Peter Lik, whom many believe is the world's most successful photographer, recently released an image that is pretty unbelievable.
Although Peter Lik is one of the most successful photographers on the planet, he is also one of the most controversial. Peter's work is undeniably impressive, but the controversy surrounding Lik's work usually has to do with the amount of post-processing done on his images. His sales team would have you believe that everything is straight out of his film camera, from a single shot, but anyone who has ever tried to photograph a landscape knows there's more going on. So how far does Peter go when it comes to post processing his images? I personally never felt like he crossed the line until he started releasing images of the moon.
Yesterday, Patrick forwarded an email he received of Lik's new image "Moonlit Dreams" to David, Mike, and I, and of course a massive debate began. How could this possibly be real?
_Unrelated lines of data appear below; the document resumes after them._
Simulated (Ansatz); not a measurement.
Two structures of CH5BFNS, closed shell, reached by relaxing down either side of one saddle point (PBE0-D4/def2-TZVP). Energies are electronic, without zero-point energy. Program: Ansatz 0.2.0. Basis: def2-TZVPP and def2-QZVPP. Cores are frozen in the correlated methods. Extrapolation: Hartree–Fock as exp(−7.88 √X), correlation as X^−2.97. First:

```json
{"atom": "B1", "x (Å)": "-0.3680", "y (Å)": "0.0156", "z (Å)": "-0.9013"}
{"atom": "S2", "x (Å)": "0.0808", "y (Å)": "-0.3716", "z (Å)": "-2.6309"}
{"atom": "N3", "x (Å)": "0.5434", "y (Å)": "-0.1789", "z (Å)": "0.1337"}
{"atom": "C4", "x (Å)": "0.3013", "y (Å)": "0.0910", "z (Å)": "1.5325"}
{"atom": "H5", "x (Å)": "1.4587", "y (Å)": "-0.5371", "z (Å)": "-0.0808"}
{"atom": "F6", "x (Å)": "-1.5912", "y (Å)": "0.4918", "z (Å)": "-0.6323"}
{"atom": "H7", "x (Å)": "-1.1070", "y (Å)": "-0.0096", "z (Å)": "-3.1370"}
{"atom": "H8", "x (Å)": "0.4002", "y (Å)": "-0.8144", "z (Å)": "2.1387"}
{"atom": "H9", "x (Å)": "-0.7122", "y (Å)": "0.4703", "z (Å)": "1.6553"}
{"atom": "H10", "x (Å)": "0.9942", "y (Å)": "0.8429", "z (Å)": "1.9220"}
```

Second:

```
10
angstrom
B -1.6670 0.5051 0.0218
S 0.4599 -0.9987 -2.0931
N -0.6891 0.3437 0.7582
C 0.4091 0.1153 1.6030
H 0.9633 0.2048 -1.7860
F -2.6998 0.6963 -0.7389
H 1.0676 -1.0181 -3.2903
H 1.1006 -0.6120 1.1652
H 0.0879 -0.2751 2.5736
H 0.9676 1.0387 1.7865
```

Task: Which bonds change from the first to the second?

Is it possible to get a correct exposure on the moon, sky, and foreground all at the same time? We all assumed it was not but David actually proves that this is possible in the video above.
Lighting Direction On The Scene
Is the lighting in this shot realistic at all? What is lighting the sky and clouds? Is that moonlight giving the clouds their backlight appearance? Is that even possible in a single exposure? Why do the trees appear to be lit from above? Can the foreground cliff face have enough light on it at the end of the day when the image is exposed for the moon? There are so many questions we have about the overall lighting in this scene.
Lighting On The Moon
Is it possible to see shadows on the moon that aren't pitch black? Why can we see a shadow on the upper right side of the moon that are a washed out yellow rather disappearing into the earth's atmosphere?
Depth Of Field
Is there any camera on earth capable of capturing both the moon and trees in perfect focus at the same time? If not, is it even possible to get this shot with focus stacking? Using this depth of field calculator, Patrick used a modest f/16 at 1000mm on a normal Nikon D800 35mm camera and the total depth of field was only 1,300 feet.
Size Of The Moon
How far back would Lik need to stand to make the moon this large in relation to the trees? Why isn't there any atmosphere distorting the shot? What millimeter lens would have to be used to register the moon this size on the camera's sensor?
One of the stranger elements of this image are the clouds. If you look at the left side of the moon, you can clearly see some clouds in front of the moon as they should be but other clouds appear to be behind the moon. This makes the moon look like it's actually WITHIN the Earth's atmosphere. Why do all of the clouds not appear in front of the moon?
Is This The Same Moon From Other Shots?
David put this image on top of another one of Lik's moon images and they matched up perfectly. Although the shadow density isn't the same, the size and shape of the shadows on the moon appears to be identical. Could Peter simply be recycling a high res image of the moon he shot on a clear day and using that throughout much of his fine art images?
Why does this matter?
Peter Lik has become extremely wealthy selling prints that his sale team swear are "real." As we all know, each photographer (and the general public) has their own view on how much Photoshop is too much, and at a certain point, we can easily cross that line. Although we haven't spoken with anyone working for Lik about this particular image, we imagine they will say that this too is a single, unaltered frame. So the question then becomes, how far is too far? If Peter simply used Photoshop to focus stack the moon and the trees to get an acceptable depth of field, most people would be ok with it. But what if he enlarged the moon to twice the size? What if the moon wasn't even in the shot at all and he added it in? What if he has a single shot of the moon that he is Photoshopping into a bunch of different prints?
What do you think? Could this shot be real or is it crossing the line that separates photography from digital art?